Comics: 2000AD Prog 2073 - Reviewed

We reviewed 2000AD Prog 2073

For those who are unaware of 2000AD, it is a British anthology series that features several different stories from different writers and artists in each issue. The company 2000AD has been around for over 40 years and is probably best known for introducing us to the character Judge Dredd and his violent futuristic world. This issue contains seven stories that feature Judge Dredd, Jaegir, Future Shocks, Sinister Dexter, Anderson, Psi-Division, Judge Fear, and Strontium Dog, with a cover from Greg Staples. What's so great about this issue is that it features an all-new set of stories, making it the perfect jumping on point for new readers.

The first story is “Judge Dredd: Fit for Purpose” and was written by Rob Williams, illustrated by Chris Weston, colored by Dylan Teague, and lettered by Annie Parkhouse. Judge Dredd is the fiercest of all of the Judges, one of many trying to prevent total anarchy in Mega-City One, 2140 AD. Being such a tough Judge, leaves you with a limited number of allies. One of Dredd's main allies is Gerhart, a member of the SJS (internal affairs), who is set to be judged of his worthiness to remain on duty. Dredd is called in to provide evidence, which could also potentially put himself in danger. Weston's drawings do resemble the superhero look that you would expect from one of the major comic book companies, but there is enough of a difference to make it look distinctly like the 2000AD style. There is a great deal of action and intricate details with the environments, along with good facial expressions. The colors from Teague are what you might expect from a typical comic these days, but it does complement the art well.

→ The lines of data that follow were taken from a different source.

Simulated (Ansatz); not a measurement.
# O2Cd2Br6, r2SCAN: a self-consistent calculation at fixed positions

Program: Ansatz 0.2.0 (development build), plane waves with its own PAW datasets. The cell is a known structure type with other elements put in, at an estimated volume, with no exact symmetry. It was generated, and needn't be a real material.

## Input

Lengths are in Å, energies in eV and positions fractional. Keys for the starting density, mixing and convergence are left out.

The second story is “Jaegir: In the Realm of Pyrrhus” and was written by Gordon Rennie, art by Simon Coleby, colored by Len O'Grady, and lettered by Ellie De Ville. Jaeger is part of the Nordland State Security Police, sent on a mission with her team to Nu Earth where there is a war going on against Southern forces. The story is short, but filled with tons of action both in space and on the planet. Coleby's art is terrific, with heavy black shading and highly detailed spaceships. The colors from O'Grady are filled with subdued purples, yellows, blues, and greens. This is definitely a story in which I cannot wait to see what's going to happen next.

Next is the complete story “Future Shocks: Freedom Wears Faces” and was written by James Peaty, illustrated by Dylan Teague, and lettered by Simon Bowland. These stories are kind of similar to Black Mirror episodes, unusual cautionary tales set in a strange futuristic society. This tale is no different. Teague's art is what shines through in this tale, with only one page having any actual color. The rest of the pages are black and with grey shading, putting an wonderful emphasis on the actual details and style of the art.

The fourth story is “Sinister Dexter: The Salad of Bad Cafe” and was written by Dan Abnett, illustrated by Steve Yeowell, colored by John Charles, and lettered by Ellie de Ville. The story involves Finnigan Sinister and Ramone Dexter, the best hitman in the future city of Downlode, hanging out in a diner while they wait for their next target. The art is very cartoony and similar to something like the classic newspaper comics, with 9 panels on each page except for the first page. It is primarily devoted to the two characters and their banter while hanging out at the table while they wait for their mark.

This is followed by “Anderson, Psi-Division: Undertow” and was written by Emma Beeby, illustrated by David Roach, colored by Jose Villarrubia, and lettered by Simon Bowland. The Psi-Division is part of the Mega-City One Justice Department that consists of Judges with psychic talents, investigating various paranormal crimes. Anderson is their top telepath (seen in the film Dredd) and is investigating the murder of another psi-Judge with her partner. The art from Roach closely resembles the style of the Judge Dredd tale, which works since they exist in the same world.

The sixth story is the one-off “Judge Fear: Memories Are Made of This” and was written by Kek-W, illustrated by Dan Cornwell, and lettered by Annie Parkhouse. Judge Fear is one of the Dark Judges, who come from a parallel dimension and believe that all life is a crime, thus everyone should be purged. Judge Fear is currently in a containment facility, shipped back from Earth in a suction trap. The Judges bring in a Psi-Judge to see if they can use him as some sort of weapon, which sounds like a very bad idea. The art from Cornwell is simply fantastic in all of its black and white glory. Color isn't always necessary and there is a definite old school underground comic feel to his art, which is filled with heavy black shading and intense action scenes.  

The final story is “Strontium Dog: The son” and was written by John Wagner, illustrated by Carlos Ezquerra, and lettered by Ellie de Ville. Set in the future after the Strontium 90 fallout, mutants have been forced into taking the only job available to them, bounty hunting. One of the Search/Destroy agents is Strontium Dog and this story begins with the S/D reopening for business. Beautifully drawn by the legendary Ezquerra (co-creator of Judge Dredd and Strontium Dog), the art is just rich in uniqueness and his specific style. 

If you haven’t been following 2000AD, now is the time to jump in and start. Go grab this issue and get caught up in some of these wonderful stories and artwork. The appealing aspect of this comic is that it offers up different stories with vastly different styles of artwork, so odds are that you should end enjoying at least one part of the whole.